Thursday, September 28, 2017

We now return you to your regularly scheduled life...

We were lucky...  very, very lucky.

Sunset, Saturday September 9th, two nights before Irma passed over us.
When Hurricane Irma final made her right-hand turn and headed for Florida, she was a strong Category Four storm.  She had just finished a devastating, and I do mean devastating, trip through Barbuda and St Thomas, as well as chewing up Puerto Rico and Cuba.  Now she was setting her sights on us. We had just finished KittenCon V the weekend before. I'd been monitoring the storm, and knew it was something we would have to watch. When the NHC upgraded her to a 175 mph, Category Five storm Tuesday morning, we knew things were about to get serious. 

Edward began taking stock of our hurricane supplies and making a list of all the things we would need to do before the storm got to us. Each item depended on her track, the predictive models and that seat of pants experience of having lived in a hurricane prone region for the last 30 years, or in Edward's case almost his whole life.  

We made the decision early in the week we were staying. Irma was targeting Florida’s east coast, we didn’t expect too bad a storm over here on the Gulf-side of the peninsula.  The worst of the weather would be in the right front quadrant, in this case to the NE of the storm. We would be to the NW, were the winds would be north to south, a good direction for us. 

We didn’t feel rushed. Tuesday evening, we went out for gas and filled the Rav’s tank. We decided not to take the gas jugs. That decision turned fateful, as gas supplies in this area quickly ran out. But by Thursday, it didn’t look like we were going to get any more before the storm got to us. I speculated that it was a combination of the refineries in Texas being off-line from the impact of Hurricane Harvey two weeks earlier, and the news reports from St Thomas beginning to get through. People were taking this storm very seriously. That was both the good news and the bad.
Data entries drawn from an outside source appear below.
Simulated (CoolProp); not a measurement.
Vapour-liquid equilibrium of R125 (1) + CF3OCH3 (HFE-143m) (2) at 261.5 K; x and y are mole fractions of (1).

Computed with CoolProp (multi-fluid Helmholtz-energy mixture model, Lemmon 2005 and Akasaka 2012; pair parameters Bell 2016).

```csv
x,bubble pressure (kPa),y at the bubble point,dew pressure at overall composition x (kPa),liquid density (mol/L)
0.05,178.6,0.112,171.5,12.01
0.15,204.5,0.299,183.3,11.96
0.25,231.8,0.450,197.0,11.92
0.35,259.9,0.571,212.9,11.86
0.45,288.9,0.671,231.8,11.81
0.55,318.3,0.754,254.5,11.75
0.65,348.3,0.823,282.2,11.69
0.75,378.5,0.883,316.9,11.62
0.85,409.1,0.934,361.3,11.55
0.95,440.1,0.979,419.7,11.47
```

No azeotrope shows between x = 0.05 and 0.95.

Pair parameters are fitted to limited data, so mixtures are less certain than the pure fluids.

As the week progressed things looked grimmer. With each day, the track nudged further westward until Irma was pointed solidly at us. Edward has a mantra: if the storm is pointed at you 5-days out you’re probably fine. Sometimes it works, sometimes it doesn't and sometimes it doesn't matter. Edward’s list grew larger. He kept adding things that needed to be done, assigning a day for the decision to execute, or stand down, for each one. But there was no standing down. Irma was as determined to pay us a visit as we were to be ready for her. 

Irma Comin’!  

This time of year, we let the stock in our freezers get low. Should we get a storm, we wouldn't have that much to lose if the power was out for an extended period of time. We keep a stock of empty juice bottles in the garage rather than buying bottled water or special containers. The smaller 1.5 liter bottles are a perfect size to freeze, giving us both ice, and later, water. We started freezing those bottles, two at a time, on Tuesday. It takes about 24 hours to freeze a 1.5 jug of water. The ice maker was already going. That takes about 48 hours to make a 2 gallon ziplock bag of ice cubes. 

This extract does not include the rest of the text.